In the days before the internet, the traditional financial market was as fragmented as today’s cryptocurrency scene: Stocks and bonds were bought over the phone, and traders suffered from high commissions, low levels of liquidity, and painstakingly slow order execution.
Today, the way that most cryptocurrency exchanges use application programming interfaces (APIs) means digital asset traders face similar challenges.
APIs and cryptocurrency trading
On professional trading platforms, APIs act as a doorway between different financial entities, connecting traders with brokers and liquidity providers. This makes markets more liquid and efficient, and enables electronic trading as we know it today with automated strategies and rapid-fire algorithms.
APIs have the potential to transform the cryptocurrency industry in much the same way they transformed the broader financial world, but in their present form they act as a barrier to institutional investment in cryptocurrency—and in the worse cases an achilles heel inviting security breaches.
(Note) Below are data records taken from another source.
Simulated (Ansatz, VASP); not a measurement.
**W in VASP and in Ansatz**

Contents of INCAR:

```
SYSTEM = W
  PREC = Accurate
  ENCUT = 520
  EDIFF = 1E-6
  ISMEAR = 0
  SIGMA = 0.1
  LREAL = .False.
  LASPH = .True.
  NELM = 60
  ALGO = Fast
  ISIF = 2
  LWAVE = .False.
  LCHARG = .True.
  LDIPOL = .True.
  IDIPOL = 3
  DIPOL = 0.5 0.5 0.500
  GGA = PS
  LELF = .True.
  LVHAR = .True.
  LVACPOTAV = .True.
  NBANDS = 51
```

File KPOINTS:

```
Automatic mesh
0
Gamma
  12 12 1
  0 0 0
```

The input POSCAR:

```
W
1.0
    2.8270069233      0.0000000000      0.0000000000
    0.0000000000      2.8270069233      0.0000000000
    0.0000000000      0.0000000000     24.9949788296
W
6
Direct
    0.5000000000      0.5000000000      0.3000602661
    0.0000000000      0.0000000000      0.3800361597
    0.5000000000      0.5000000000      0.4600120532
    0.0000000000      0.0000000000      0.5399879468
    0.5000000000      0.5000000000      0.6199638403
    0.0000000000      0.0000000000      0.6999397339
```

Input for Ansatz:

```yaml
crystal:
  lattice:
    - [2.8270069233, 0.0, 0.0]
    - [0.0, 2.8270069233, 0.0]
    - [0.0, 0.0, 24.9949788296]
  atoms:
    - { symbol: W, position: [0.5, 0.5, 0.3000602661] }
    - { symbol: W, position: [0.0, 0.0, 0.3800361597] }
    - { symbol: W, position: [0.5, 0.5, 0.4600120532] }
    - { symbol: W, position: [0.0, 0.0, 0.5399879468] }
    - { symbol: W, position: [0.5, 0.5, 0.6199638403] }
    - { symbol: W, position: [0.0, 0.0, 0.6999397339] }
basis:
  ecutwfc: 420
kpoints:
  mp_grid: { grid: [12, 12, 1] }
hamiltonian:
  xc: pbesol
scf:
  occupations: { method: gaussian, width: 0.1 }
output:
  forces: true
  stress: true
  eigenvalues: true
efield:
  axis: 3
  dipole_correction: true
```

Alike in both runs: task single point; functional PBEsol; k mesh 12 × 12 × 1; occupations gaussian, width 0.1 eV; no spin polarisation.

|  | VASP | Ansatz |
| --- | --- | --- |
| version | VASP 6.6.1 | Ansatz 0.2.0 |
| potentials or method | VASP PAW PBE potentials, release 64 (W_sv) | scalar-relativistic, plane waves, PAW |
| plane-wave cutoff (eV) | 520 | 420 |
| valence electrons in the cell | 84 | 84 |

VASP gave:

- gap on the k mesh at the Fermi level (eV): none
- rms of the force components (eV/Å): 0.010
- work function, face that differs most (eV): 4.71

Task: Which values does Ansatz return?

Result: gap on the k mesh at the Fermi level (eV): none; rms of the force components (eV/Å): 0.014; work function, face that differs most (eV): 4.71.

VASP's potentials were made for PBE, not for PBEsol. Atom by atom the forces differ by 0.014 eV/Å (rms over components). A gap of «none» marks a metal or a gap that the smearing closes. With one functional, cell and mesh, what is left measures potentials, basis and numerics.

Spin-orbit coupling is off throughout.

Most cryptocurrency exchanges today opt for REST and WebSocket API architectures.
- REST APIs rely on request-response sequences to communicate between brokers and traders. This style of communicating information can lead to high latency with traffic jams forming on the servers during times of high demand. This makes REST incompatible with full scale institutional-grade trading platforms.
- WebSocket APIs are asynchronous and don’t rely on the request and response paradigm. This allows them to maintain the same performance as the volume of data increases, and makes them a popular option for streaming real-time market data. But while WebSockets are a powerful tool, they can experience security issues when scaled for institutional applications and often need to be combined with REST in a hybrid API that splits market data and order execution between different protocols.
Neither REST or WebSocket APIs are widely used by traditional institutional platforms that require robust and scalable order execution between brokers and traders.
The Financial Information eXchange (FIX) protocol
FIX is a free and open source API standard that has become the language of the global financial markets.
Unlike REST AND WebSocket APIs, FIX was designed specifically for the financial industry. It was originally developed for the equities market in 1992, and then spread from stocks to bonds, foreign exchange, and derivative markets to become a universal global format. Today it is the de facto messaging standard for communicating trade information across all asset classes between brokers, exchanges, mutual funds, investment banks and trading platforms.
Many of the world’s leading financial institutions—including Barclays, CME, Goldman Sachs and J.P. Morgan—are members of the FIX trading community and contribute to its development. This helps ensure that FIX adoption continues to spread and more financial firms are able to enjoy the benefits.
Minimal latency
FIX was designed to support real-time access to rapidly changing financial data. The fastest FIX engines can process up to 100,000 orders per second with minimal latency, allowing exchanges to scale to handle institutional-grade trading needs.
Access to liquidity
FIX delivers deeper pools of liquidity to traders by allowing them to aggregate orders across different exchanges, and get access to bigger and better liquidity providers. This means better quality of execution and lower chances of slippage.
High security
FIX is battle-tested by 25 years of market action and is proven to be one of the most secure ways to trade. The ongoing safety of FIX is supported by the FIX Cybersecurity Working Group which boosts security by researching and publishing guidelines.
Privacy
FIX lets traders running proprietary systems preserve privacy by keeping the details of their strategy completely secret.
Smart order routing (SOR)
FIX allows traders to handle orders using Smart Order Routing. This minimizes liquidity fragmentation by tapping various different trading venues to find the best execution path for an order at any one time, according to market conditions.
Opening the door to institutions
These benefits make FIX a mainstay of traditional institutional-grade trading platforms. But the API has not yet caught on in the cryptocurrency world where it is supported by only a handful of exchanges.
By not using FIX, cryptocurrency exchanges are closing the door on professional traders that need an institutional-grade API to run algorithms and connect with liquidity providers.
eToroX uses FIX to offer the same level of service to institutions as traditional exchanges. This makes it easier for hedge funds, algorithmic traders and institutional players to participate in the cryptocurrency market.
The liquidity that these big players bring will create a stabler market, ultimately supporting the transition from traditional asset classes to crypto-assets.